Managing a production environment consisting of numerous containerized microservices can pose quite a challenge. Coupling this with the requirement for rapid release cycles and just in time scaling, Azure Container Service (ACS) provides a very promising solution.
Having adopted ACS at Covve for our production Docker environment, and having learnt tons along the way, this is a run through of some of the main lessons and gotchas we’ve gathered along the way.
Setting the scene
In a microservices environment, each service will consist of many containers which are spawned and die dynamically inside physical hosts that scale out and in. In the meantime, for each service, the outside world must have a fixed endpoint always available to respond to a request.
These are some of the challenges which ACS promises to deal with. It makes it simpler for an engineering team to create and manage containerized applications. It does so through leveraging the Docker format and offering a variety of famous tools such as DC/OS, Docker Swarm and Kubernetes for scheduling and orchestration.
In Covve we adopted ACS along with DC/OS about a semester ago in order to deploy part of our solution. The first phase included the deployment of our stateless dockerized services. The second phase included the deployment of our stateful services and most specifically some of our databases (Redis, Cassandra, Elasticsearch). Phase one is already in production and phase two is on its way. Based on this experience, here are 5 + 1 things to keep in mind before starting with Azure Container Service.
Lesson 1: Do not be afraid of the ACS JSON template. Use it from the beginning!
The entire JSON that describes an ACS and its components can be exported from an already existing ACS deployment or be found on GitHub. While a first look at it can be quite intimidating -since its size can be a few thousand lines- my first advice is to invest as much time as it’s needed in order to thoroughly understand it.

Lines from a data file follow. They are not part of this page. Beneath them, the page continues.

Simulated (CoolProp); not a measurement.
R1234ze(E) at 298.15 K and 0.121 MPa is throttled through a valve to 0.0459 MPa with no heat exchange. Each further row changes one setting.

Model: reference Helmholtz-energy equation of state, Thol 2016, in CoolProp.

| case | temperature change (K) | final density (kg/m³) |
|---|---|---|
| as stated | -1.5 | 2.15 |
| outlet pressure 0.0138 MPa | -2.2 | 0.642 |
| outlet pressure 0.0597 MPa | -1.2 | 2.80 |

- Deploying an ACS from the Azure UI greatly limits the capability to fully parametrize your environment since it does not expose most of the available configuration options. However, all of them are available through the template. For example, you may want to change the IPs of your master nodes of the deployed cluster in order to solve a possible IP clash when trying to peer your ACS VNet with an already existing one.
- Understanding the template and its outcomes will allow you to optimize the produced environment, get rid of components that you may not need, and avoid possible extra charges.
- Having the JSON file of the ACS enables proper source control and versioning of the deployment. Treat it exactly as you treat your code.
Go to the ACS resource group deployment, Automation script and Download the template.
Lesson 2: It’s something between PaaS and IaaS – What happens with software updates?
When you deploy an ACS you actually deploy a set of resources along with some preconfigured software for scheduling, orchestration, containerization etc. Once ACS is deployed, releasing your first dockerized service can happen immediately. In this respect, ACS behaves like a typical PaaS setup (which nowadays is transformed to Containers as a Service - CaaS).
However, updating the various software components is not provided by Azure (which is actually IaaS-like behavior). This means that updating your DC/OS and all of its components in a production cluster while ensuring no downtime is practically impossible. An update like this can only happen through deploying a brand new ACS with the new versions preinstalled. After that, you should redeploy all your services. Do not worry though, since deploying fast and uniformly your services is one of the most important promises of the containerized world!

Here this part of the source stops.